Coty Inc. (COTY - Free Report) is on a roll, courtesy of its strong Luxury unit and other endeavors. These upsides have helped shares of the company surge a whopping 77.3% in the past three months, easily crushing the industry’s growth of nearly 25%.
However, Coty continues to battle supply-chain hurdles. This was one of the reasons behind the company’s continued sluggishness in the Consumer Beauty segment during the second quarter of fiscal 2019. So, let’s see if Coty’s robust growth-driving initiatives can offset these hurdles and help sustain this Zacks Rank #3 (Hold) stock’s stupendous momentum.
Factors Keeping Coty Strong
Coty’s Luxury segment has been performing impressively for quite some time now, primarily backed by solid brand performances, innovations and strong consumer demand. Though revenues in this segment were hurt by supply-chain headwinds to some extent in the second quarter, other factors made up for it. Net revenues in the segment rose 7% to $1,017.5 million, while LFL revenues improved 10.8%, driven by the inclusion of Burberry and growth in core portfolio. Further, brands like Gucci, Tiffany, Chloe and Calvin Klein fueled growth. These factors along with fixed cost reductions also led to enhanced adjusted operating income. In fact, management is committed toward further bolstering performance of the Luxury segment.
Additionally, gains from buyouts have been largely benefiting Coty’s top line. The buyout of the iconic Burberry brand largely fueled the Luxury segment performance in the second quarter of fiscal 2019. The company has been also benefiting from the acquisitions of Good Hair Day or ghd, and Younique. Also, Coty acquired Procter & Gamble’s (PG - Free Report) global fine fragrances, salon professional, cosmetics and retail hair color businesses along with select hair styling brands (the P&G Beauty Business). The company is on track with P&G Beauty’s integration. Moreover, the company successfully rationalized its portfolio with 14 brand reductions, in an attempt to simplify portfolio and undertake efficient allocation of resources.

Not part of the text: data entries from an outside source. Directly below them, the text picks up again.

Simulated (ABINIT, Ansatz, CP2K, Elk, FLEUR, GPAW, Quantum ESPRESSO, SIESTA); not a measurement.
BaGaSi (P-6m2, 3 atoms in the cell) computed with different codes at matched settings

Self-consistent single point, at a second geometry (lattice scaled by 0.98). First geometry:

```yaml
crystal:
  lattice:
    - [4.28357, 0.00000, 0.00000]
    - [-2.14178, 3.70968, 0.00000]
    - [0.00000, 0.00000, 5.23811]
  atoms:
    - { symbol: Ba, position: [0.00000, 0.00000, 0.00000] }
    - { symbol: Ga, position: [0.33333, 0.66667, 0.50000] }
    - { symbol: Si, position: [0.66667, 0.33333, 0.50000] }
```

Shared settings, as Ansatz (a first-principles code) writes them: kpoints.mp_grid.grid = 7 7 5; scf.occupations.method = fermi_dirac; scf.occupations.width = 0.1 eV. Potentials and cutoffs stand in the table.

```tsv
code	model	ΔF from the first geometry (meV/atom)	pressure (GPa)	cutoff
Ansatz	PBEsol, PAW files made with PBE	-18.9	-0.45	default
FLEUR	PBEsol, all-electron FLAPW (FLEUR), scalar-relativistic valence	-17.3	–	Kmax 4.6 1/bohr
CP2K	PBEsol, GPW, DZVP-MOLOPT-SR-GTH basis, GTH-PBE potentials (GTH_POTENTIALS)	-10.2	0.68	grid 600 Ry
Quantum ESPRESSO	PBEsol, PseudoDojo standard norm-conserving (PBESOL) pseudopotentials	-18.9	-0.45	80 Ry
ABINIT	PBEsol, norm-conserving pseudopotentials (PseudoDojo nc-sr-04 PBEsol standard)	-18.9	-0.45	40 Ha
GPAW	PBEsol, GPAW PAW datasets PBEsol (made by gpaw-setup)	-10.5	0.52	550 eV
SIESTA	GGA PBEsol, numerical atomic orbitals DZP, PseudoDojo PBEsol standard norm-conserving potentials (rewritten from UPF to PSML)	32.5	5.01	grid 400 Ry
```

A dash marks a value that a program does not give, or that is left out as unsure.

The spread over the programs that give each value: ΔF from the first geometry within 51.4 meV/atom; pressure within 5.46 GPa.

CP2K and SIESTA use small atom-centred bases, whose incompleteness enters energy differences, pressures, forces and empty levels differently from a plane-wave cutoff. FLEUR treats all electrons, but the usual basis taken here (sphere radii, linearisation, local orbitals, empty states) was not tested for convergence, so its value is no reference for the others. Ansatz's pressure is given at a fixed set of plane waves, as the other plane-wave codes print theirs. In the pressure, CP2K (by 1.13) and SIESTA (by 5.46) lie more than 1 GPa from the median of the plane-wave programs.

Apart from this, the company is on track with transformation efforts. To this end, Coty is building and streamlining back office operations, upgrading systems, optimizing manufacturing and logistics, and simplifying overall operations. Simultaneously, the company is focusing on investing in brands and transforming digital capabilities to drive sustainable growth. Management is encouraged by the progress made in the last two years and targets realizing synergies worth nearly $750 million by 2020 on the back of cost, procurement, supply chain and SG&A savings.
Consumer Beauty — a Worry
Coty has been witnessing persistent sluggishness at its Consumer Beauty segment, which has been posting soft organic sales for the past few quarters. The segment remained pressurized in the second quarter of fiscal 2019, wherein revenues plunged 15% to $967.8 million, and like for like (LFL) or organic sales declined 7.3% year over year. Results were hurt by supply-chain disruptions, stemming from customer penalties and increased promotions, among other factors. Also, persistent softness in mass beauty categories in the United States and Europe dented results.
Well, Coty has been battling supply-chain hurdles for a while now. These headwinds lingered in the second quarter of fiscal 2019, wherein the company’s top line was hurt by soft performances of the Consumer Beauty and Professional Beauty segments, with supply-chain headwinds being a major concern. Notably, LFL revenues in the Professional Beauty segment dipped 0.8%, mainly due to supply-chain disruptions, which hurt the company’s OPI brands in North America and internationally.
While the company is on track to mitigate supply-chain issues and enhance the Consumer Beauty segment, full recovery may take time. Nonetheless, we believe that Coty’s robust aforementioned drivers and impressive e-commerce business are likely to help it keep the spectacular momentum alive.